On Friday, November 30th, 2018, hotel chain giant Marriott announced that its reservation database had been the target of a data breach. Details are still emerging at this point, but an investigation revealed that there had been “unauthorized access to the Starwood network since 2014”. Marriott reported that the personal information of about 500 million guests had been compromised. That makes this the second-largest breach in history (that we know of).

It appears that the Starwood Reservation platform was the source of the breach. Back on September 2016, Marriott closed the acquisition of SPG, creating the world’s largest hotel company with over 5,700 properties, 1.1 million rooms, and a new portfolio of 30 brands.

What data was breached?

The type of information stolen varies, but due to the nature of hotel reservation systems, highly sensitive “personally identifiable information” (PII) was compromised. Of the 500 million people affected, Marriott stated that 327 million guests may have had some combination of the following PII hacked:

  • Name
  • Mailing address
  • Phone number
  • Email address
  • Passport number
  • Starwood Preferred Guest (‘SPG’) account information
  • Date of birth
  • Gender
  • Arrival and departure information, reservation date, and communication preferences

In addition, Marriott was unable to verify that some guest’s credit card information was not stolen. Marriott uses encryption security to protect credit card numbers, but they could not rule out the possibility that the hackers got access to the encryption keys which could potentially unlock troves of payment data.
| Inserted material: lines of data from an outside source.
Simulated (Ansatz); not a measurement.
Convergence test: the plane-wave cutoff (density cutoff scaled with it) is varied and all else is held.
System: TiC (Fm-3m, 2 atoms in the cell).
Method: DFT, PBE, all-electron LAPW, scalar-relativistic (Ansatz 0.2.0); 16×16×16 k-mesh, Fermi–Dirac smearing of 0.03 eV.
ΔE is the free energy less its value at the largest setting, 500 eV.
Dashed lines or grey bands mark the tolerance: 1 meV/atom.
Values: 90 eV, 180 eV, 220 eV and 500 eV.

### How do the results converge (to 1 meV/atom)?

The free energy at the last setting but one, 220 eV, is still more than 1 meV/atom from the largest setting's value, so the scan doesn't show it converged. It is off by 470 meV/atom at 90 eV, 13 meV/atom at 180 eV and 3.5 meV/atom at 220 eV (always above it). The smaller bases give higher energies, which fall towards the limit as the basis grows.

This is some of the most valuable data that can be sold on the black market. Thieves can use this info to tailor a phishing attack to your particular weaknesses. In worst case scenarios, this info could be used as the foundation of an effort to steal identities.

How did it happen?

An internal security tool flagged the unauthorized party’s activity on September 8. Marriott then discovered that the hackers had accessed the information, encrypted it and attempted to remove it. It took Marriott until late November to decrypt the information.

In a press release, Marriott CEO Arne M. Sorenson said: “We deeply regret this incident happened…We fell short of what our guests deserve and what we expect of ourselves. We are doing everything we can to support our guests, and using lessons learned to be better moving forward.”

It’s still unclear how the hackers accessed the data, but it’s not the first time Starwood has been subject to a data breach. In 2015, 54 Starwood hotels in North America fell victim to a malware attack which aimed at stealing credit and debit card information through payment systems at restaurants and stores.

What are the affected hotels?

The breach specifically targeted the SPG reservation system so guests who made bookings at the following properties were affected:

  • W Hotels
  • The St. Regis
  • Sheraton Hotels & Resorts
  • Westin Hotels & Resorts
  • Element Hotels
  • Aloft Hotels
  • The Luxury Collection
  • Tribute Portfolio
  • Le Méridien Hotels & Resorts
  • Four Points by Sheraton
  • Design Hotels
  • Starwood-branded timeshares

What to do if you think you’re affected?

If you stayed in a Starwood property on or before September 10, 2018, it’s likely that some of your personal information has been compromised. Marriott has set up a dedicated website and call center to answer frequently asked questions.

Some other steps you can take:

  • Cancel your credit cards used to make a booking (better to be safe than sorry).
  • Reset your SPG passwords.
  • Ensure that you have 2-factor authorization setup on any online accounts with sensitive information – e.g. Banking, Email, iCloud, Dropbox, etc.
  • Sign up for WebWatcher (Marriott is offering affected guests a year’s worth of fraud monitoring services for free).

What should companies do to protect against data breaches?

Breaches like these highlight the importance of implementing a comprehensive cybersecurity program for your business. However, no matter how much you focus on compliance, processes and mitigating risks, mistakes happen and litigation follows. In Marriott’s case, a class action lawsuit has already been filed alleging that the hotel chain “failed to ensure the integrity of its servers and to properly safeguard consumers’ highly sensitive and confidential information.”

If your customers can purchase your services over the web, then you likely hold enormous amounts of sensitive data such as financial information, SSNs and more. You are also required to comply with many privacy and notification laws regarding the loss of this information. A cyber liability policy is designed to protect you from the financial consequences of a cyber attack. The policy will pay for notification costs, damage to your systems and the cost to comply with regulations.

Want to read more on the subject?  We’ve picked out some articles we’ve published that we highly recommend reading if you’re interested in learning how to protect your company against cyber threats:

5 Takeaways from the Verizon Data Breach Report 2018

Top 5 Tech E&O and Cyber Claims

Top 6 forms of social engineering and how to protect your business

3 cyber insurance lessons from the HBO data breach

 


Interested in hearing more about how you can protect your company from the financial and reputational effects of data breaches? Talk to us! You can contact us at info@foundershield.com or create an account here in order to get a quote for a cyber liability insurance policy.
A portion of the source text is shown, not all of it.